Reed Mullin, drummer and cofounder of long-running North Carolina hard rock outfit Corrosion of Conformity, has died, according to a social media posts from the band, fellow musicians and many of the friends he had made in the music world over the years. He was 53.
The cause of death was not announced, but Mullin had struggled with alcohol abuse, among other health problems, in recent years, which caused him to miss multiple shows and essentially take a leave of absence from the band over the past four years.

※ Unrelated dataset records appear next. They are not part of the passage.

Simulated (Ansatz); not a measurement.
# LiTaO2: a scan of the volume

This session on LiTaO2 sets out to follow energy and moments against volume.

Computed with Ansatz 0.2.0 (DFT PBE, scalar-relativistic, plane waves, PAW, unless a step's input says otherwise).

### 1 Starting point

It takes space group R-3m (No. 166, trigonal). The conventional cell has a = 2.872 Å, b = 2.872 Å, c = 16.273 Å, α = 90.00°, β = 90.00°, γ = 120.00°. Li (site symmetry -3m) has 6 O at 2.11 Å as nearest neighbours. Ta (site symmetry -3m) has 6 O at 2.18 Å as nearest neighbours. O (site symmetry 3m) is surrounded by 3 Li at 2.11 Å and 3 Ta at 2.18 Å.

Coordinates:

Mullin cofounded C.O.C. in 1982 bassist Mike Dean and guitarist Woody Weatherman. The group was originally a hardcore punk outfit — releasing the albums “Eye for an Eye” and “Animosity” in 1984 and ’85 — but over the following years slowed down and turned into a more hard rock/metal-leaning band. The group’s sound expanded when singer Karl Agell joined in 1989, and their 1991 outing “Blind” launched the band’s most commercially and critically acclaimed era. They signed with Columbia Records and released a series of albums through the ‘90s (Agell left in ’93), the most commercially successful being 1994’s “Deliverance”; the band toured opening for Metallica two years later. C.O.C. left Columbia but retained a solid core audience into the 2000s, splitting in 2006 but reforming four years later.
They continued to tour and record, but Mullin’s alcohol problems grew worse and he was basically placed on leave from the band after many missed shows and an alcohol-related seizure in 2016. He worked with them sporadically over the following years, but his health declined.